It's a terrifying matchup by nearly every quantifiable method. The Rockets lost all four games to the Lakers in the regular season. Ron Artest made headlines with his constant trash talk with Kobe Bryant, but the talking was the only true competition. Bryant torched the Rockets with 28.3 points per contest on a blistering 53 percent from the field, while Artest shot a brutal 32.6 percent and averaged 13.3 points.

Shane Battier wasn't much better, shooting 36.8 percent and scoring seven points. Perhaps more concerning is that the Lakers' most vulnerable spot -- Derek Fisher at point guard -- is the Rockets' weakest position as well, and something they weren't able to take advantage of. Aaron Brooks scored 10 per game on 38.5 percent shooting, while Kyle Lowry chipped in with four points on an ice-cold 26.1 percent from the field.

"The good news is that the bandwagon is clear," Battier told Hair Balls. "I don't think that we'll have to worry about overconfidence or that we'll have people telling us that it will be an easy series. They're playing as well as anyone in the league right now."

Yao Ming was efficient against LA, shooting 56 percent, but LA kept him under 16 points behind a swarming defense that limited his shots and didn't foul. Yao averaged just 3.3 free throws against LA, his second-fewest against any team. And two of those games came without the defensive presence of Andrew Bynum. 

So, what happened? In short, it wasn't the dynamic Lakers offense, led by one of the greatest players of all time as well as outstanding complementary parts like Pau Gasol and Lamar Odom, that did the most damage. It was the defense that was suffocating, holding Houston to 82 and 81 points in the two games in Los Angeles. 

The Lakers didn't front Yao the way Portland did. Instead, they routinely sent a guard (often Kobe) from the weak side to double Yao on the baseline. This led to numerous strips because of poor recognition from Yao and poor communication from his teammates.  

Moreover, even when Yao saw it coming, he struggled to find the open man. As a team, the Lakers are so long that they close off passing lanes and make tremendously quick defensive rotations. This meant that even when Yao felt the double-team and kicked it out, shooters like Artest and Battier weren't able to get shots in rhythm, and that led to poor percentages. 

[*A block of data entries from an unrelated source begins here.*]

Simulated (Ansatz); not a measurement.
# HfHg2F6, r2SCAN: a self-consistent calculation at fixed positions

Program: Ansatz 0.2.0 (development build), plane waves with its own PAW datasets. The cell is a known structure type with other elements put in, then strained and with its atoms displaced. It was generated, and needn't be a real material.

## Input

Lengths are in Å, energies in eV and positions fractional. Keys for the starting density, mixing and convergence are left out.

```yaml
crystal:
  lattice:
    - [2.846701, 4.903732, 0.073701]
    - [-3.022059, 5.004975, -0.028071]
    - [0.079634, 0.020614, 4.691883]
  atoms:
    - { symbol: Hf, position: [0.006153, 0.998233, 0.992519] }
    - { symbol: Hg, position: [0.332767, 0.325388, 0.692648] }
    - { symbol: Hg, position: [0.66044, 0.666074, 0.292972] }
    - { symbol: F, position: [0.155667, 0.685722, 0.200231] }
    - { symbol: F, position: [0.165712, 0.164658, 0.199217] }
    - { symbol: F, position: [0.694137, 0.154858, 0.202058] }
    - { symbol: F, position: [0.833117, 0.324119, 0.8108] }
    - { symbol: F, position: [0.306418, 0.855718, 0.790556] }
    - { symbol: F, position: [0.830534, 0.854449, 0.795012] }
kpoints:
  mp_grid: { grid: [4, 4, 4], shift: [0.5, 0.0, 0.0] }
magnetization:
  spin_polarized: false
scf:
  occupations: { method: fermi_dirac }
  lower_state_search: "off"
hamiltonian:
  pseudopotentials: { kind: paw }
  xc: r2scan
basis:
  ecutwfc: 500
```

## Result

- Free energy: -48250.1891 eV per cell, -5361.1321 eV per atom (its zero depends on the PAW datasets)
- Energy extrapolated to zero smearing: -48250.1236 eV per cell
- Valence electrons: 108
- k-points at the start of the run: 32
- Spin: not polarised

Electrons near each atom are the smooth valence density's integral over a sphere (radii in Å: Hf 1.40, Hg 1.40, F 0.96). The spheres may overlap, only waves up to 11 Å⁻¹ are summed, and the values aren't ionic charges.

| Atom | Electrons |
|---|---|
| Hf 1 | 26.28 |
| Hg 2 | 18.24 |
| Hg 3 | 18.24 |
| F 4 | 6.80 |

But despite those problems, the final three Rockets-Lakers games were somehow there for the taking in the closing minutes. In the January 13 game at Toyota Center, the Rockets led in the final minute. In the March 11 game in Houston, the Rockets were tied with 2:26 to go. In the April 3 game in LA when the Rockets scored only 81 points, the Rockets were within one in the fourth quarter and down only five with 4:41 to play.  

As a result, the Rockets aren't merely satisfied to be here. 

"I'm not happy just getting out of the first round," Artest said. "That's just not how it goes here. That's not LA's goal, that's not Boston's goal, that is not Cleveland's goal and it's not our goal." 

On offense, it started in those games with former Laker Von Wafer, who scored 17 a game on 58.3 percent shooting. It was also Luis Scola, who made LA pay for its sagging defense against Yao with 12.3 points on 62.5 percent shooting. The same principle also benefited Carl Landry, who averaged 14.3 points and 7.3 rebounds on a smoking 64.3 percent from the field. 

All in all, the components to offensive success were speed and movement off the ball, making the Lakers pay for their overaggressive, trapping defense. 

But another key came defensively, where the Rockets improved throughout the season. They gave up 111 to LA in November, but that went down to 105, 102, and then 93 in subsequent meetings -- quite an effort against a juggernaut that averaged nearly 107 a game. 

"We've had some issues with them this year, but we're going to go in there and try to muck it up and try to make it a knuckleball-spitball game, and try to win ugly," Battier said. 

Kobe got his points, but the Rockets held Gasol and Odom each to about 48 percent shooting, well under their averages. The Rockets' ability to guard Kobe without double-teaming (a mix of Battier and Artest) usually gives them a better shot at containing the LA role players. 

Also, the Rockets are used to the challenge due to a Portland team that played a comparable style. A big issue with the Lakers is the Gasol matchup -- an incredibly lanky big man with the height to score inside and cause defensive problems but also with a jumper that extends to 20 feet. But if there's a player in the league comparable to Gasol, it's Lamarcus Aldridge. And as great as Kobe is, it's hard to play any better than Brandon Roy did in the first round. 

In the end, it's hard to see the Rockets having the perimeter closer, unless Artest remains red-hot like in Game 6, to win the late-series game in LA that will probably be necessary to advance. However, there's reason to be optimistic that Houston can compete. The Lakers have held Artest, Yao and Battier all under typical outputs, and yet the Rockets still had the final three games (all without Tracy McGrady) go down to the wire. 

It says here that at least two of those playoff veterans will build off the first-round momentum and step up with quality offensive performances, making it a compelling series. 

Prediction: Lakers in seven (Remember, Ben correctly picked Rockets in six in the first round.)